High Availability in Home Assistant

Is there any way or guide available for setup high availability to the home assistant?

1 Like

Nearest high avalaibility I have found here for customers so far is a daily backup stored on a separate machine and an similar hardware configuration (NUC) ready with HA image flashed on it ! If NUC dies, disconnect from network and power, plug new one in place, wait initial HA setup and then upload the backup :slight_smile:

1 Like

I used to run 2 proxmox nodes, using shared storage on a NAS drive. It was possible to automate startup of the ha vm on the 2nd node when the first failed. I don’t think it was true ha, but close. Only problem was, I’d then have to physically move the usb stick for zigbee.

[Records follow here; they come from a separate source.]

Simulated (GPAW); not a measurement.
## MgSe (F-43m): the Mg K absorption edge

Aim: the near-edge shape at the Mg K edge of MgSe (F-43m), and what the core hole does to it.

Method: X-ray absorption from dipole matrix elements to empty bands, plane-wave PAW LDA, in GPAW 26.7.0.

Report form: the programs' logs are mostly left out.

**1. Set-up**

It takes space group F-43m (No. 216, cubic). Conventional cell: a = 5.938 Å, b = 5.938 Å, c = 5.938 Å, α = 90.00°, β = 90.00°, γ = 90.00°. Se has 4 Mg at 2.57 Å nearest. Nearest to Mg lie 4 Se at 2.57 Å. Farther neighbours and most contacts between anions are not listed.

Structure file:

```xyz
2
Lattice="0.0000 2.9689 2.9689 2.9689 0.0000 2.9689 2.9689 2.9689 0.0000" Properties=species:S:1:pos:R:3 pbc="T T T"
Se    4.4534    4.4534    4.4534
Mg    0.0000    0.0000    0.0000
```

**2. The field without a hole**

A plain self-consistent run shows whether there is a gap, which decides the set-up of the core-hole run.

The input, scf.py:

Anyhow, energy prices being what they are, I only have one server powered up now (and I ditched proxmox, cos I didn’t like the gui).

1 Like

You can do a little of the way by moving all your devices over on MQTT, because a MQTT broker allows multiple clients to listen to it, so multiple HA installations can use the same MQTT broker and stay up-to-date and they can also send commands that way.
This setup requires hubs/gateways, so you need Zigbee-to-MQTT hub, RF-to-MQTT hub, WiFi-to-MQTT hub and so on.
The problem is that hardware devices are still a single point of failure, because technology and protocols do often not allow multiple hubs.

2 Likes

I am using Proxmox…
Having HA OS in a Virtual Machine - and the Database on another MariaDB Server, it would be easy to clone the existing instance - and with Backups running in Proxmox it is also another level of “high availability”.

Sure… if the server dies, that’s another topic - but I beleive… in this case - I have other concerns.

One important rule in autmation:
Don’t rely on a single point of failure.
Design your System in a way - that - IF HA or your Hardware dies - you are still be able to do the important things manually.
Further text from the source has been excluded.